ISTANBUL — Zebulon Simentov looked tired but relieved as he exited the customs and baggage claim area of Istanbul’s new airport on the shores of the Black Sea Sunday morning.
It had been quite a trip from his home in Kabul, where he became a minor celebrity to the international media as the last surviving Jew in Afghanistan. He was a colorful symbol of a community whose history stretches back at least 1,500 years.

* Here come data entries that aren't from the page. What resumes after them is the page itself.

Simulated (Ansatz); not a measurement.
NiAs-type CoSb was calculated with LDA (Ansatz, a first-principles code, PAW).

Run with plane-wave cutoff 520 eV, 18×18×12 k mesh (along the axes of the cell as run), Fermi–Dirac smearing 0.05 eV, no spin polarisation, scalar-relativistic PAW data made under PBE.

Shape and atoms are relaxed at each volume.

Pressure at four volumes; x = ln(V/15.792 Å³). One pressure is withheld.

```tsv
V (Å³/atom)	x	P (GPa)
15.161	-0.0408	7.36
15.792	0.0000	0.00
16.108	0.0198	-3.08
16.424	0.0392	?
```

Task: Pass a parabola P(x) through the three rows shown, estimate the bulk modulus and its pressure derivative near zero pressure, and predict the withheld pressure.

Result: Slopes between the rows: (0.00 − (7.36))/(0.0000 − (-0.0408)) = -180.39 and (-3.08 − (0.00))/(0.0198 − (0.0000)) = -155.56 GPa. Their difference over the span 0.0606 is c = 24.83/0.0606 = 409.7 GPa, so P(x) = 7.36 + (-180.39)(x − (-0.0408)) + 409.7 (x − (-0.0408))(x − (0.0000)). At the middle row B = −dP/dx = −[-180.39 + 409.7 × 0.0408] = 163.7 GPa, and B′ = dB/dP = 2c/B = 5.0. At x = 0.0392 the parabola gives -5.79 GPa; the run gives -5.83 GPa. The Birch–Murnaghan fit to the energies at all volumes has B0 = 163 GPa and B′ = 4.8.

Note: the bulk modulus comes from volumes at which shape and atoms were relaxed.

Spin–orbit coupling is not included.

Though it was reported in early September that Simentov had finally left the country after the Taliban’s latest takeover, the details of how and where he had gone remained a closely guarded secret. The Associated Press reported on Sunday that he had been smuggled over land through to Pakistan and spent the past month in an Islamabad safehouse. But, like thousands of other Afghan refugees, he could not stay.
“We had to get him out because he did not have any legal status there,” said Rabbi Mendy Chitrik, the chief Ashkenazi rabbi of Turkey and director of the Alliance of Rabbis in Islamic States, who met him at the Istanbul airport. “The Turkish government has been very helpful in giving him a visa and securing his route to freedom.”
Simentov has previously expressed his interest in moving to Queens, New York, where he has some family. His two daughters and his ex-wife — who he has finally granted a Jewish writ of divorce after two decades of refusals — live in Israel.
Moti Kahana, an Israeli-American businessman who bankrolled Simentov’s operation, said he is working with Senate Majority Leader Chuck Schumer, a New York Democrat, to get Simentov permission to settle in the U.S.I met Simentov when he exited the airport and tagged along to Chitrik’s home for a quick lunch before he headed off to his hotel. Depleted from the journey, Simentov, who is 62 and only speaks Dari, had little to say during the car ride, but he perked up later over the kosher food and the opportunity to put on tefillin for daily prayers.
A stiff-necked Jew
Born in Afghanistan’s Herat province in 1959, Simentov had long refused to leave his homeland, even after he was imprisoned during the Taliban’s first stint in power in the 1990s.
An eccentric character, he lived in Kabul’s last remaining synagogue. For a time, Simentov shared the building with the only other native Jew remaining in the country, Ishaq Levin; they had a famously frosty relationship up until Levin’s death in 2005.
The Taliban’s resurgence in August didn’t frighten Simentov, he said during the car ride on Sunday. He has said in prior interviews that he was more worried about the groups in conflict with the Taliban, including the terrorists known as ISIS-K.
He even waffled about leaving as the U.S. military’s departure grew imminent. In an interview with Arab News, Simentov had originally declared that he would leave after the High Holidays in September, but when the time came, he refused to board a plane arranged by Kahana and Rabbi Moshe Margaretten, a Satmar philanthropist. The plane was instead used to rescue the Afghan women’s soccer team.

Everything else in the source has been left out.